Trend Setting

The firm lobbied the federal and many state governments during the depression to open up bank merchandising to the public.  Allowing these physical changes helped alter the customer’s actual and perceptive separation of personal interaction, and this open environment continues to be the method of personal banking that is utilized today.


W.A. Sarmiento describing some of his unique stairs and his calculations for designs.

By 1940, many of the financial industry’s leading journals such as Burroughs Clearing House were promoting the inclusions such as fluorescent lighting, recessed and indirect lighting, acoustic ceilings, sound-absorbent rubber-tile flooring, glass-block interior partitions, and reinforced-concrete construction in the “ultra-modern” bank building.  In addition, it was also typical as banks became more similar to retailers that they took on similar elements of storefront retail design such as floor-to-ceiling plate glass windows and large multicolored neon or backlit signs, and time and temperature boards.  Bright colors on the interior replaced dark tones, and large murals filled blank walls or sometimes floors, commanding new attention from customers.

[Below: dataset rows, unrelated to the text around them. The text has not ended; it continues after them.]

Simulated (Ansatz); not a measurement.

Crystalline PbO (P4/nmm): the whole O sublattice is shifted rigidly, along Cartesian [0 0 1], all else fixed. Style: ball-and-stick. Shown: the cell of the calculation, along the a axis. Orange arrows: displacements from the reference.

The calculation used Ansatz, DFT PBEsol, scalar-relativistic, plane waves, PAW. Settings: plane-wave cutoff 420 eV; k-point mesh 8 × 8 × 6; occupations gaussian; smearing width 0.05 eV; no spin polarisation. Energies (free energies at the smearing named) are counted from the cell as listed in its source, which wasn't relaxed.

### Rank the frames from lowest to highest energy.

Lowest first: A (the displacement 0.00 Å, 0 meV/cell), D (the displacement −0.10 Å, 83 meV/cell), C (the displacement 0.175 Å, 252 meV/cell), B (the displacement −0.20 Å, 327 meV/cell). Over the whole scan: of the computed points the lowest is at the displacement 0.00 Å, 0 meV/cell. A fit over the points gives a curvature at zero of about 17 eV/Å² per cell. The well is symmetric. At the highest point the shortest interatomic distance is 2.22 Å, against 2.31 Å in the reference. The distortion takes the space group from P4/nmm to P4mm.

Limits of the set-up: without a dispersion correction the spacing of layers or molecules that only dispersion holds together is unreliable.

In 1953, Bank Building & Equipment Corporation owner Joseph Gander said, “Until five years ago, most American bank buildings were colonial or classical in design.  Now 90 percent of the banks are going contemporary modern.”  One year later, the Manufacturers Hanover Trust Bank by Skidmore Owings and Merrill in New York City would create national headlines as modern bank architecture became mainstream in America.  However, the work of the Bank Building & Equipment Corporation to create modern design was already making more headway to move modernism forward at a more rapid pace in many small towns and medium size cities.

In hiring progressive designers and capitalizing on the popular appeal of unconventional designs, the Bank Building & Equipment Corporation leaped to the forefront of bank design.  W.A. Sarmiento and William F. Cann were among the futuristic-minded designers using expressive structural systems and non-traditional geometries for some of the company’s most intriguing buildings.  These featured expressions of technological advancements such as parabolic arches, complex massing and compound curves, thin-shell concrete domes, and other bulbous volumes.

The Bank Building & Equipment Corporation of America has also been part of the movement to help perfect drive-up banking under their theory that “if they can’t drive in, they may drive by.”  They promoted that their research led to the installation of the first drive-up teller unit, which contributed to the widespread proliferation of the full-service branch bank.

Understanding new trends in development and design, Gander was also attempted to stimulate new geographic markets for modern architecture such as Central America and the islands of the Caribbean Ocean.  And as Gander noticed outside of America, “there is even more universal acceptance of modern architecture because they have never recognized the older styles of architecture.”  Chief Designer W.A. Sarmiento was the company’s lead outside of the United States.  He reflected recently that even he believed that their success was limited due to these countries inability to pay the 8% architectural fee, which to them seemed like gross overspending for a non-necessity.  However, Bank Building & Equipment Corporation desired to grow the Mexico City office and marketed heavily in the country.

While the company could stress the economy of new buildings overall, new design was still able to provide an updated appearance with touches of elegance that lent a futuristic look to banks. Architect W.A. Sarmiento's bank designs often showcased intricate central stairways in the lobby. By virtue of the technology available and Sarmiento's genius, you are transported into another dimension, ascending ifrom the customer floor into a mysterious carved space above or making the graceful transition from first to second floors on a virtual spacewalk. These types of stairways were used in banks such as First National Bank & Trust of Lincoln, Nebraska; Fidelity Federal Savings of Glendale, California; Great Western Savings/Van Nuys Savings Bank, Los Angeles, California; and the Phoenix Financial Center in Phoenix, Arizona. (Listen to audio clip above for a description.)

Where much of this success led was to the Bank Building & Equipment Corporation’s emergence as a top design-build firm in the mid-twentieth century.  J.B. Gander held deep concern that his top designers could leave the company with their client list and ideas so he separated many of the functions within the company between several departments.  As a project would come in, the designer would take the lead to create the product for the site.  That design would be passed onto the architectural department, headed by the lead architect for the development of a full set of construction drawings.  The architect would be responsible for passing those onto the construction department for building.  Construction would also be working with cost estimating and budgeting throughout the process.  Therefore, the a building could get built within one company, but move through the series of departments swiftly without the client knowing many hands were involved.